Thousands of NJ Residents Live in These 23 Failing Housing Complexes

NJ Senators Demand Help for Thousands Living in Failing Housing

On October 17, 2017, NJ Advance Media reported “Thousands of N.J. residents live in these 23 failing housing complexes.”

The news is alarming. “Across New Jersey, thousands of low-income and elderly residents are living in subsidized housing, many on rent subsidies that come from the U.S. Department of Housing and Urban Development.”

U.S. Dept. of Housing and Urban Development funding is working to prevent and end homelessness in New Jersey.

“Last year, HUD paid more than $1.5 billion in housing subsidies for New Jersey residents living in more than 500 properties – the majority of assistance coming through Section 8 housing vouchers. However, HUD data shows thousands of people are living in properties that have failed federal inspections. Any score below 60 out of 100 results in a failed inspection.

An analysis of HUD data found that at least 23 New Jersey properties failed their last inspection. Those properties comprise more than 2,400 units. Buildings can fail a HUD inspection for a number of reasons, including the presence of vermin or mold, or for broken appliances and other disrepair.”

NJ Advance Media also reports that with an immediate response “N.J. senators demand help for thousands living in failing housing.”

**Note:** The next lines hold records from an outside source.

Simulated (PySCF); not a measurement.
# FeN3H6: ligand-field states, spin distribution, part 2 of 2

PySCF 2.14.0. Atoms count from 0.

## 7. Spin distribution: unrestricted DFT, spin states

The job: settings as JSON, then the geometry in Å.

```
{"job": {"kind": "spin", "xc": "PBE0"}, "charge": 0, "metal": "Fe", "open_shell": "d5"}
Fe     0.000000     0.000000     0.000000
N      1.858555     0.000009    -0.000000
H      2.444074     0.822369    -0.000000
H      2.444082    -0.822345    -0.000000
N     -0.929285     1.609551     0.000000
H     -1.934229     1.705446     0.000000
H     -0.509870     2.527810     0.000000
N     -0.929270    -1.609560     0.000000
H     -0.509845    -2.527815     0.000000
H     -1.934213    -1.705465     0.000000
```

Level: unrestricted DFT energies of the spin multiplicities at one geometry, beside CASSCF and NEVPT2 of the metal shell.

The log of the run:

“Two New Jersey senators are urging lawmakers to move quickly to pass legislation that would help tenants, following an NJ Advance Media report found that thousands of people in the state live in at least 23 failing subsidized housing complexes.”

“Senators Jennifer Beck, R-Monmouth and Ronald Rice, D-Essex, are calling for help to “address this crisis,” according to a statement from the legislators. The pair previously introduced legislation aimed at protecting renters after an Asbury Park Press investigation into New Jersey rental housing that was published earlier this year.”

“From the top of the state to the bottom, innocent people are suffering while their landlords collect a paycheck from the government,” Rice said in the statement. “It’s outrageous.

HUD’s regional leadership weighed in on this news “Lynne Patton, HUD’s regional administrator overseeing New York and New Jersey, acknowledged that withholding subsidies was often a last resort, but added that the department could start doing it more often.

“There’s no reason these properties should be operating like they are given the amount of money we give them,” Patton said about properties that fail inspections.